The powerless olive farmer

As farmers we are powerless. Because the individual olive farmer has no market power and is forced to accept whatever price is offered for his olives. I think it is time for a change. Why? We are the ones who invest in the land, the trees, infrastructure, equipment, irrigation, hard labour and risk. The only options available for reducing our costs is to become mechanised and increase the population of olive trees per hectare. As organic farmers, this contradicts what we stand for.

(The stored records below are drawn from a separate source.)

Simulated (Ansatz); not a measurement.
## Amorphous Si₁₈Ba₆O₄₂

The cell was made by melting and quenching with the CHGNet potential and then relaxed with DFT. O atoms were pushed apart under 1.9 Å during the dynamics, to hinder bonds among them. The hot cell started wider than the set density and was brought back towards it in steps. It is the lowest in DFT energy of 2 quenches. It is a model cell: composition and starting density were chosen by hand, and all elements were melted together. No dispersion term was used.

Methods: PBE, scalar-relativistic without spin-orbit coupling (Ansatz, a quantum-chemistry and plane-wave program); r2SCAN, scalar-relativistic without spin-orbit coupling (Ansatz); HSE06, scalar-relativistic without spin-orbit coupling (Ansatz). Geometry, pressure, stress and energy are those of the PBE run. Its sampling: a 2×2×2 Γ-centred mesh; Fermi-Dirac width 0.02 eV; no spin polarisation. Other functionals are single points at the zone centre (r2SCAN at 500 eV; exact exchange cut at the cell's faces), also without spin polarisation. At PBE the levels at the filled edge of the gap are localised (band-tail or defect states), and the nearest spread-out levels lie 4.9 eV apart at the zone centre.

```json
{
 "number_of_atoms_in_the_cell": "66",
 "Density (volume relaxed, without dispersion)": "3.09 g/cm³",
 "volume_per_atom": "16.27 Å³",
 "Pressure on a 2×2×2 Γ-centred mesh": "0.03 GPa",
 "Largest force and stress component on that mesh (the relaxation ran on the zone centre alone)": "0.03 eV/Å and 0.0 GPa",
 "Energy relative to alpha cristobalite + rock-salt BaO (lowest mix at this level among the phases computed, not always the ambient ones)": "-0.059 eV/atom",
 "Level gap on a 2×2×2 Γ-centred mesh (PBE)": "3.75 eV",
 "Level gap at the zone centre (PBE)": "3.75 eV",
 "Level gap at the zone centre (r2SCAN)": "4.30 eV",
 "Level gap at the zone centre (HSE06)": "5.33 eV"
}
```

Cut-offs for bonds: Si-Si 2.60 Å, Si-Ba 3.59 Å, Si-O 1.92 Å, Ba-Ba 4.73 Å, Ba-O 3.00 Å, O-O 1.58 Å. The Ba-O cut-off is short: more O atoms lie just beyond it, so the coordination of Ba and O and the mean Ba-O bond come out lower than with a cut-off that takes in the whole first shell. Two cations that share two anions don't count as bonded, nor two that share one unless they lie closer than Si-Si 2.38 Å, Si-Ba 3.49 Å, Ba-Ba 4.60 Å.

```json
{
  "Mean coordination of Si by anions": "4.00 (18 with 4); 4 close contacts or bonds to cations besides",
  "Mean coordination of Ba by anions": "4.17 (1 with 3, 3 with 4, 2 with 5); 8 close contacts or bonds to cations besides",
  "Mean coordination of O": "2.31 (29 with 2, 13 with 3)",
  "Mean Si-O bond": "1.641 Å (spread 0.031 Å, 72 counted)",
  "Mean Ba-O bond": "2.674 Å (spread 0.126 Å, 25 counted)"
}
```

Around 95% of small to medium olive farms run at a great loss. Your total cost per hectare is roughly in the region of 3500 euro whereas the gross income reaches figures of 2750 euro. In our region, where the olive cooperatives dictate and are paying 0.40 euro/kg, the net loss will be substantially higher. Farmers are then removing their ancient olive trees (of great value) and opting for intensive and hedgerow systems increasing the olive tree population from 250 to 2500 per ha; at great cost. The concept of intensive olive farming to satisfy reduced production costs and increased profit margins for the farmer to become financialy viable in this competitive industry, destroys the soil and ecosystem.

The power lies in the hands of the buyer of the olives. They alone dictate the price leaving no room for negotiation. This then makes olive farming financially non viable. This is a problem and needs to be addressed when you consider that the average olive farmer in Spain is over 60 years old. The present financial reward makes it disheartening and impossible for the young, enthusiastic and capable olive farmer to survive. To turn this situation around and encourage young farmers to take up olive farming we as farmers need to reclaim our power.

Some of the ways that we are approaching this is by value adding to our olive production by producing an organic extra virgin olive oil and educating the public to purchase a superior product. We are aware that this is not an easy route to take because it requires excessive knowledge in media marketing, branding, packaging and growing a supportive client base. What differentiates us from other olive oil producers is:

  • The way we manage our existing ancient olive trees to optimise their individual environments and meet their specific needs.
  • They are manually pruned to ensure maximum production and health.
  • Reducing soil compaction: not using heavy machinery. The only compaction we might have is on the rare occasion our small and light tractor passes over the land to mow or for grass seeding, the rest is just footfall.
  • Eliminating heavy machinery: everything is done by hand with the greatest attention to detail. Just look at the use of mechanical olive harvesters alone which are responsible for the destruction of thousands of birds, chicks and eggs in their nests as well the bruising of olives that will negatively impact the flavour.
  • No chemicals: our organic extra vergin olive oil is genuine.

To establish our sense of worth, we need to find a market of consumers that are prepared to pay a fair price that reflects the value of the superior product. Only then can the industry revert back to a profitable and appealing venture.

I would like to appeal to the discerning buyer, who will have an in depth and honest look at the organic extra virgin olive oil they are purchasing. Find farmers who share our philosophy. This way you will invest in olive farming that will not only be genuin regenerative farming but create the opportunity for young enthusiastic farmers to come onto the land. Otherwise, the industry becomes destructive and mechanised, rich in compacted dysfunctional soils and ultimately leads to global desertification.